Clio got coffeed
Please bear with me while I dry off and meantime, here are some historical pictures!
Hello,
Happy Friday and thank you for being a subscriber to Coffee with Clio! If this is your first letter, I’m sorry. This is not business as usual. If you’ve been here a while, you know this isn’t business as usual but I’m still sorry.
You see, yesterday my love of coffee and my love of the historical muse, the wonderful Clio, coincided in exactly the wrong way. There I was, settling down at my desk with my laptop open, a fresh cup of coffee and happy hours ahead looking at Chola inscriptions from 10th-century South Asia. I dabbed on a bit of hand cream, for the chilly air of Istanbul can dry the skin. I picked up my coffee, feeling that all was well with that particular moment. I’m sure you see, as I did not, where danger might lie…
Down slipped the handle of the coffee cup through my slippery grip and everywhere went the coffee. Not a lot of it got onto my laptop but enough that I am typing this on my phone. I can’t currently type ‘p’ or ‘o’ on my computer. It is the case that, with sufficient creativity, it is viable to say quite a bit while using just letters that exclude the absent cases but… as you can see, it gets pretty convoluted pretty quickly.
So, please bear with me. I’ll be back next week with some fully alphabetically enriched historic delights but in the meantime, to brighten up your Friday and mine, here are some very cool historic things to look at!
This is the abbey of Pomposa, between Venice and Ravenna, in northeastern Italy. It was built in the 6th century as a Benedictine monastic centre, though most of the standing buildings today date from the 11th century and just after. The land around it is fly for miles around, so that this would have stood out in the landscape. Abbeys like this, in the second half of the fist millennium CE across Italy became centres not just of religion but of local government as the Roman Empire shrank and lost a lot of its state capacity. Over the centuries, Pomposa became a major centre for justice, administration and music.

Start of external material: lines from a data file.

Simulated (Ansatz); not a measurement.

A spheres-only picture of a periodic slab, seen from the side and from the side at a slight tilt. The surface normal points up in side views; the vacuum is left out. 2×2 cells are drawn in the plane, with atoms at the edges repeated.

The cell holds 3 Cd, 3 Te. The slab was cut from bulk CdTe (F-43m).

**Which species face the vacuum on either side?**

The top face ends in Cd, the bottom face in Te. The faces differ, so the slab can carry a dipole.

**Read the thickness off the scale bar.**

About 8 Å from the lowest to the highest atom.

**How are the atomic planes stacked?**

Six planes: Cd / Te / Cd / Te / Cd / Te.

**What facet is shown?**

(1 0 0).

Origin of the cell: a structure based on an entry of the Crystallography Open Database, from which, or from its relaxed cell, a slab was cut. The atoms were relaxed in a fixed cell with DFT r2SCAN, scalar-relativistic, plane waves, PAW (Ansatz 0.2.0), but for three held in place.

Its walls are set with older pieces of sculpture, reused from Roman buildings. From the eleventh century it also became common to set glazed ceramic bowls into the facade of buildings. There advertised connections to wider trade networks, especially with the Muslim states of the south of the Mediterranean. But they were also colourful and would have glittered in the light. You can see in the picture below where they would have been, between each of the arches (which have reused columns in them!).
Pomposa also has gorgeous wall paintings from the 12th-16th centuries, using local colours for the paints and showing how styles from the cities found their way on to rural centres like this.
This huge wall painting covers the entire back wall of what would have been the refectory or dining room, hence the image of the Last Supper to the left. It had been painstakingly peeled away from the wall by conservators and then re-hung on a metal frame to stop damp damaging it, which is itself quite something to contemplate. This is a painting from the mid-14th century when artists were experimenting in Italy with ideas like perspective. Check out the table on the right, which is nearly but not quite at all the right angles. And the wine in the glasses is going its own way, too. But these were experiments with new techniques and an effort to think differently about space.
And I leave you with something I don’t think so I saw on previous visits to Pomposa, because it certainly surprised me! I don’t know when it is from or why it is there but on the floor of the church, I did not expect to see an elephant!
Thus, I hope diverted and a little delighted, I leave you, in this beastie’s splendid company. Forgive a picture show with less of my usual context but at least you have ps and os. And by next week, so will I!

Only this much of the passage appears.